Friday, 20 February 2015

OUR EYES ARE BORN AGAIN- OGAGA IFOWODO

The poet was a student union leader and a prominent executive member of the NANS. He was an activist, who often mobilize people into action against the country.

This poem is of the contemporary generation, written to present the hopelessness, lack and poverty in the contemporary Nigeria. This poem captures the social reality of Nigeria, using Lagos as the spatial setting. The poem starts thus:
           'Daily our eyes are born again
            to sorrows wider than the world...

This shows how they daily wake to face sorrows which do not seem to ever decrease. These sorrows are of poverty and lack, which is depicted with the empty cooking pots. Since they have nothing to cook for food, the spiders have taken over while the lizards now rule their kitchen. All these is to depict the level of poverty in Nigeria.

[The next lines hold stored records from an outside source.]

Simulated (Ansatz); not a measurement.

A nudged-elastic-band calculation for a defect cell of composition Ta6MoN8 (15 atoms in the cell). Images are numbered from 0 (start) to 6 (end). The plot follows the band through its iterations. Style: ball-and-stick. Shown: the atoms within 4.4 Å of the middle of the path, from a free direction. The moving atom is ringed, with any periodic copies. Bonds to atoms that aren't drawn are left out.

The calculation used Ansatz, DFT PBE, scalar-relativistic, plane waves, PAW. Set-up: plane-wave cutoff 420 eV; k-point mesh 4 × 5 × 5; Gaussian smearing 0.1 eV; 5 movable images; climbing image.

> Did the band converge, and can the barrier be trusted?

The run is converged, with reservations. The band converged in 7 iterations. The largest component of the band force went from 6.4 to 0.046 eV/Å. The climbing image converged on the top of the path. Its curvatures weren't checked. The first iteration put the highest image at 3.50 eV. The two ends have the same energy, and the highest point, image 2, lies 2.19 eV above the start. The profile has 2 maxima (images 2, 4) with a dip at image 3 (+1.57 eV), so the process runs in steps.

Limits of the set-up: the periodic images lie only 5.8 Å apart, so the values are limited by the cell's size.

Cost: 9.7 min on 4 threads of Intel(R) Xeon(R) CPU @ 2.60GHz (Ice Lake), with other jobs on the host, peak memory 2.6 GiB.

This poverty suffered by the citizens  push them to the streets to illegally seek money. Despite the hot weather, many still fill the streets struggling for naira.

Due to all these struggles, the setting becomes rough and people begin to commit illegal  crimes. They engage in works, whether legitimate or illegitimate, only to get a means of living.

In the midst of all these, preachers parade preaching against sin. This act of the preacher contradicts the action of the street. This is only to present how religion is only a means of escape. People hide under the shadow of religion as strategy to escape the unpleasant realities of life.

The poet moves on to create an image of beggars on the streets and thse images evoke pity. They are kept awake because of the shout of the hungry children, who have had nothing to eat.

This pathetic condition of the people cause daily death. To the poet however, this death should be seen as a miracle. This is because, death which has now become a normal phenomenom is not ideal and not meant to be. Dead bodies are seen daily and the grave- diggers are overworked.

So, if the beautiful things we used to experience have now been replaced by sorrowful situation, it is then a miracle.

The last four-lines are protestive. The poet asserts that, if they daily wake to experience sorrow, they should revolt rather than accept their situation. Just as they suffer, their blood  should also boil in anger to fight the forces responsible for their sorrow.

As a contemporary poem, it is preoccupied with the social realities of the country. It presents the pathetic condition of the poor Nigerians and how religion is used as escape from these realities. The poet however call everyone to action to fight for their rights rather than accept this dehumanzing condition.